Liberalism: the quality or state of being liberal, as in behavior or attitude As the non-committal dictionary. com definition above suggests, the term “liberalism” is an elusive term to define. Whose faces are attached to the term? John F. Kennedy? Franklin D. Roosevelt? Barrack H. Obama? Does it evoke thoughts of the New Deal, Civil Rights, and Environmentalism? Or is it to be associated with James and John Stuart Mill, David Ricardo, Jeremy Bentham, and laissez-faire style economic policies? Without clarification, making reference to liberalism can be misleading.

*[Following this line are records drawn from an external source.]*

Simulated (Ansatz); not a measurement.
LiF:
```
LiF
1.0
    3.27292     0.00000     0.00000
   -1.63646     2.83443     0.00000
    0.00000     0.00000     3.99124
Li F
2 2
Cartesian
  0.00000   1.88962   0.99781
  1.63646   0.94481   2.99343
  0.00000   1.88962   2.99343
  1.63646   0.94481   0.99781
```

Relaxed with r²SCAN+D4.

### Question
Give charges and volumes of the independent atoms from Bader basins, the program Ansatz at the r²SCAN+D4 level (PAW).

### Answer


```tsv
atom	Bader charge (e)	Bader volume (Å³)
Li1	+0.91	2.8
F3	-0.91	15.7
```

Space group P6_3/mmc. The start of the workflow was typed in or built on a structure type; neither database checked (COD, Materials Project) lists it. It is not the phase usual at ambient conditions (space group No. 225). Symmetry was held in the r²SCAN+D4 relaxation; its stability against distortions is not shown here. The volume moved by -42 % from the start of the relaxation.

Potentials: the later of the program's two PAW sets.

In this examination of the term, an attempt will be made at shedding some light on the origins of and the different meanings of the term liberalism. Milton Friedman, an influential economist and former advisor to President Reagan, had a laissez-faire view of economics and politics. He distinguishes between the “19th century Liberal” and the “20th century Liberal”. In the introduction to his book, Capitalism and Freedom, he makes clear the distinction and in trying to find a “convenient” brand to his viewpoints, he claims that, “the rightful and proper label is liberalism.
According to Friedman, the change in meaning of the term came around the same time as the Great Depression, and in economic policy came to be associated with reliance on the government.
In criticism of those that assumed the title, he wrote: “The 19th century liberal regarded an extension of freedom as the most effective way to promote welfare and equality. The 20th century liberal regards welfare and equality as either pre-requisites of or alternatives to freedom. Friedman was an individualist, free-market advocate, and his political philosophy and personal character can be better understood by this rebuttal to John F. Kennedy’s famous inauguration speech: In a much quoted passage in his inaugural address, President Kennedy said, “Ask not what your country can do for you — ask what you can do for your country. ”
It is a striking sign of the temper of our times that the controversy about this passage centered on its origin and not on its content. Neither half of this statement expresses a relation between the citizen and his government that s worthy of the ideals of free men in a free society. The paternalistic “what your country can do for you” implies that government is the patron, the citizen the ward, a view that is at odds with the free man’s belief in his own responsibility for his own destiny. The organismic, “what you can do for your country” implies that government is the master or the deity, the citizen, the servant or the votary. To the free man, the country is the collection of individuals who compose it, not something over and above them. He is proud of a common heritage and loyal to common traditions.
But he regards government as a means, an instrumentality, neither a grantor of favors and gifts, nor a master or god to be blindly worshiped and served. He recognizes no national goal except as it is the consensus of the goals that the citizens severally serve. He recognizes no national purpose except as it is the consensus of the purposes for which the citizens severally strive. (Friedman) If Milton Friedman represents the economic policies of classical liberalism, John Maynard Keynes is the economist of modern liberalism.
Keynes was a very influential British economist and philosopher who founded the macroeconomic theory known as “Keynesianism. ” Keynesian economics advocates government economic-intervention and argues that the free-market alone lacks sufficient stabilizing factors. Among those influenced by the economic policies and philosophy of Keynes is the father of progressivism (progressive is sometimes interchangeable with modern liberal) and the New Deal, Franklin D. Roosevelt.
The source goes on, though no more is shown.